St. Matthias Episcopal church is one of the most historic churches in all of North Carolina. Situated on a hill top in Asheville’s historically African American East End community, the church began its services as a historically African American church in 1865 as a part of Trinity Episcopal Church under the leadership of Jarvis Buxton Junior.
Buxton was born in Washington, North Carolina in 1820, and raised in the Episcopal tradition. His father was also a priest. He was educated at the University of North Carolina where he graduated in 1839 and he subsequently traveled to the mountain counties to begin an episcopal ministry. With the help of Thomas Patton and with the support of other prominent families in the Asheville area his Trinity Church in Asheville became the location for one of the first independent black congregations in town, The Freedman’s Chapel.

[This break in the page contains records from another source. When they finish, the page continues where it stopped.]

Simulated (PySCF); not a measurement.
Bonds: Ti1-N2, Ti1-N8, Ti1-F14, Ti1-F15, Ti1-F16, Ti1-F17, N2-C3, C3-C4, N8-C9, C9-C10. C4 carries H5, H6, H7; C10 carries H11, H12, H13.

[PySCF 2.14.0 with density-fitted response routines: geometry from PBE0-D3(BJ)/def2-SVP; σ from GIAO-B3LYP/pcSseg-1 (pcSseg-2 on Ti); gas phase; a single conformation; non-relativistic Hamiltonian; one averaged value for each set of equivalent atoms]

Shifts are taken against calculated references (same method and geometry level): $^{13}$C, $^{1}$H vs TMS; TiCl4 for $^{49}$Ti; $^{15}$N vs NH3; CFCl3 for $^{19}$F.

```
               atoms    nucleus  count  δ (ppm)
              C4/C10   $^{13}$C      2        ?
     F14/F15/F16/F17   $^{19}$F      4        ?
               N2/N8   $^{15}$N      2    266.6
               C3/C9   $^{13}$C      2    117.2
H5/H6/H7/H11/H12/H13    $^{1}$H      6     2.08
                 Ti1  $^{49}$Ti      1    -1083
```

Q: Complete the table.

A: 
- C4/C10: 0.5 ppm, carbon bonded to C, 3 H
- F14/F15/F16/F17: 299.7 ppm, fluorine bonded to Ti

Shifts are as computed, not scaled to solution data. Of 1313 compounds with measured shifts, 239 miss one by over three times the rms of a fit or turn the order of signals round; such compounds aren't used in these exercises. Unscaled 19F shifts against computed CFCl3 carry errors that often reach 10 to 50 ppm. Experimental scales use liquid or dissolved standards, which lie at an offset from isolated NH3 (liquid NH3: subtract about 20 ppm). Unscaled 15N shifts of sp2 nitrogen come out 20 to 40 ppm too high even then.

With the support of Trinity Church members Hattie and James G. Martin their building was used as a meeting place for the newly freed black congregants beginning in 1865. The church was dubbed the Freedman’s Chapel. Dr. Darin Water’s dissertation “Life Beneath The Veneer: The Black Community in Asheville, North Carolina from 1793-1900” describes the formation of the Freedman’s Chapel as an effort by the well-to-do white community of Asheville to aide in the spiritual growth of African Americans after emancipation and one of several thriving congregations despite the Baptist tradition being preferred among many African Americans. Black congregants would meet at Trinity Church in the afternoons where Buxton would hold a second service, but soon, the congregation outgrew their secondhand-services and needed a building of their own.
Work for the new home for the Freedman’s Chapel began in 1894 and the building for St. Matthias Episcopal Church was complete in 1896. The church has been recognized on the National Register of Historic Places since 1979. It’s National Park Service description is as follows,
Sited on the western slope of Beaucatcher Mountain in Asheville’s “East End,” the historic black neighborhood of the town, St. Matthias Episcopal Church stands as one of the finest churches ever built for a black congregation in North Carolina. The handsome Gothic-style brick structure with elaborate interior woodwork houses the oldest congregation of black Episcopalians in the western part of the state. First known as Trinity Chapel, it was founded for the newly freed slaves of the area in 1865 by Jarvis Buxton, a noted Episcopal rector who had .organized the first Episcopal congregation for free blacks in North Carolina in Fayetteville in 1832. Trinity Chapel flourished under various leaders and by the end of the nineteenth century a new church was needed to serve the growing congregation. Bishop Joseph Blount Cheshire laid the cornerstone of the present structure in February, 1894; the building was completed in 1896, and the name of the church changed to St. Matthias. St. Matthias maintained its influence into the twentieth century, and has aided in the formation of several black Episcopal churches in, the Diocese of western North Carolina.
To this day, St. Matthias serves the Asheville community. It is a welcoming church with a focus on social justice and community unity. Thanks to wonderful community leaders the church has remained well-maintained and active. Hopefully, this historic and beautiful place of worship will remain a beacon of hope for the Asheville community for years to come.